The Institute of Energy Security (IES), is calling for further probes into reports that many oil-funded projects in the three regions of the north are non-existent.

The Institute wants those found complicit after the investigation prosecuted.

According to latest information from the Public Interest and Accountability Committee (PIAC), about 50% of earmarked projects supposed to have been funded with Ghana’s petroleum revenue do not either exist or were not properly executed.

Speaking to Citi News, Principal Research Analyst at the Institute of Energy Studies, Richmond Rockson, said those responsible for diverting the funds must not go unpunished.

“This is as a result of our institutions not being able to monitor such projects because these projects will normally go to Parliament, get approval, and when the expenditure is done you expect the Auditor General to be able to audit and bring a report. But we don’t have the systems working carefully, it has to take PIAC to go and follow up and check whether these projects are ongoing or not.”

“…So like I said, it must be investigated, these companies must be prosecuted and any official found to be culpable must be brought to book because we cannot continue having these issues and wasting the limited resources that we have in this manner,” he added.

Background

PIAC had told Citi Business News after its inspection of the beneficiary project areas that, the state lost about $1.2 billion dollars to the supposed non-existent oil-funded projects.

Chairman of PIAC, Dr. Steve Manteaw, in an interview, said his outfit had written to the Finance Ministry seeking clarifications on the matter while calling on the Auditor General to look into the findings.

“On these visits, we discovered, to our dismay, that about half of the projects were either non-existent or poorly executed,” Dr. Manteaw said.
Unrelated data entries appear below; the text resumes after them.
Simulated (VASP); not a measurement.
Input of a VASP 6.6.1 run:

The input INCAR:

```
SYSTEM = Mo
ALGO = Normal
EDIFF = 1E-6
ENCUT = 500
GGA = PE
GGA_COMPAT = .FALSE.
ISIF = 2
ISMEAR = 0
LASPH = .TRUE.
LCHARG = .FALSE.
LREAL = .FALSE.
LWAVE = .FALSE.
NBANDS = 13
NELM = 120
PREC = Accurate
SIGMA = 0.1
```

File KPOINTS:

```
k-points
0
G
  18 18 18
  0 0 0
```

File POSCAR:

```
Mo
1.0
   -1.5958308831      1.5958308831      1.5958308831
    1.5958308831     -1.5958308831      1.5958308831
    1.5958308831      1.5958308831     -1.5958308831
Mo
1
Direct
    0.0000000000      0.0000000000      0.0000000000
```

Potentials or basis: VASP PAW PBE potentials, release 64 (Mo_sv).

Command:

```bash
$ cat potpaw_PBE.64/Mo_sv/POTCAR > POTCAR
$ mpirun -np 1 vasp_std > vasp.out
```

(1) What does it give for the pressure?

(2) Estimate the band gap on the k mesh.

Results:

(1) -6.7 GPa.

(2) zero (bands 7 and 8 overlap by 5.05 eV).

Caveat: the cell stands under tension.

As an example, he noted that “there was a particular case of the Duuri Dam where an amount of about GHc 58,000 was allocated for rehabilitation works. The allocation was done in 2014, but as at 2016 when we visited the project site, nothing had happened. The project was actually non-existent.”

“There is also the case of Nakore dam in the Wa central municipality. There was the Farikiya Islamic school in Tamale. Again, when we visited [these sites], the projects were nonexistent,” he added.